2. Forbidden Methods in Columns

In dbsync_columns, the method field must only contain data types (string, integer, etc.).

  • Do not use primary, unique, index, or foreign as a method.
  • Use modifiers for single-column constraints or the dbsync_tables fields for composite constraints.

3. Oracle Data Types and ORA-01790

When synchronizing to Oracle, you might encounter the following error during the data copy phase:

ORA-01790: expression must have same datatype as corresponding expression
-- OR
ORA-01704: string literal too long

This happens when Laravel generates a bulk insert and Oracle internally interprets some values as CLOB while others are treated as VARCHAR2, typically when very large text values are involved.

If you are certain that:

  • The schema is correct
  • The affected columns are defined as text, mediumText, or longText
  • The error occurs during the data copy phase

Then you can enable row-by-row insertion for that specific table:

dbsync_tables.has_large_text_values_in_oracle = true

This forces each record to be inserted individually inside a transaction, ensuring proper bind variable handling and avoiding Oracle type mismatch issues.

⚠️ This setting should only be used when necessary, as it reduces insertion performance compared to bulk inserts.

Package tables and their meaning

dbsync_connections

Defines source and target Laravel connections.

Field Description Type Example
source_connection Connection name for the origin (string) oracle
target_connection Connection name for the destination (string) mysql
active Enables or disables this connection (bool) true

dbsync_tables

Defines what to sync and how.

Field Description Type Example
source_table Source table name (string) user
target_table Destination table name (string) user
min_records Minimum number of records required for the sync to be considered successful (int) 1
active Enables or disables synchronization for this table (bool) true
source_query Optional custom SELECT (string) select...
use_temporal_table Enables temporal strategy (bool) true
batch_size Insert chunk size (int) 500
copy_strategy Optional JSON to force a specific copy strategy. (int) {"type": "chunkById", "column": "id_user"}
has_large_text_values_in_oracle Forces row-by-row insertion instead of bulk (use only if needed, mainly for Oracle edge cases) (bool) false
primary_key * Primary key definition (array) ["user_id", "rol_id"]
unique_keys * Unique constraints (array) [["name", "type"]]
indexes * Index definitions (array) [["name", "description"]]
connection_id Reference to the connection used by this table (int) 1

The primary_key, unique_keys, and indexes fields are only required when using composite keys. Otherwise, they must be defined in the modifiers field of the dbsync_columns table.

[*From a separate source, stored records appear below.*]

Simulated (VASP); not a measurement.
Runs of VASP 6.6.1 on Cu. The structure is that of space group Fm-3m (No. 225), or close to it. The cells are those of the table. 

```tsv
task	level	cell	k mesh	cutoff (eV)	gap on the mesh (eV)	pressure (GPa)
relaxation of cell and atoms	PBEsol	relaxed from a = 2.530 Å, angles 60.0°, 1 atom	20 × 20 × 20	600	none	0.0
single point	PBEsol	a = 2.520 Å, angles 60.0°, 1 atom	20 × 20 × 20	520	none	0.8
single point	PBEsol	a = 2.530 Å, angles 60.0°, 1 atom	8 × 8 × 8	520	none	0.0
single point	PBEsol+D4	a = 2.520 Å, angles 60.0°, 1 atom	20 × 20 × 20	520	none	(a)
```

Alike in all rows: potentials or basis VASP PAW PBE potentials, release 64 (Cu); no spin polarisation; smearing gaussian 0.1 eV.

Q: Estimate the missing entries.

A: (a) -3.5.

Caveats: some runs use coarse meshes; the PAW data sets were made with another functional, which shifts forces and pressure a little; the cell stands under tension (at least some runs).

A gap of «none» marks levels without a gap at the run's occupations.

IMPORTANT: The format of these fields (unique_keys, and indexes) is an "array of arrays". Otherwise, the execution will throw an error.

dbsync_columns

Defines table structure using Laravel schema semantics.

Field Description Type Example
method Blueprint method (string) string, integer, decimal, foreignId, etc.
parameters Method parameters (array) ["name", 100] || ["user_id"], etc.
modifiers Column modifiers (array) ["nullable", "unique"] || [{"method": "constrained", "parameters": ["user_id"]}], etc.
source Defines where the column value comes from (table or virtual) (string) table / virtual
source_config Optional JSON configuration for virtual columns (e.g. { "type": "uuid" }) (json) {"type":"uuid"}
self_referencing Indicates whether the foreign key references the table itself. For example, comment_id in comments. (bool) true
case_transform Indicate whether copying the data will convert it to uppercase or lowercase. (string) upper | lower
code This column does nothing during synchronization. It's only there to help populate the dbsync_column_table table with IDs more easily. (string) user1

dbsync_column_table

Defines the relationship and ordering between tables and their columns.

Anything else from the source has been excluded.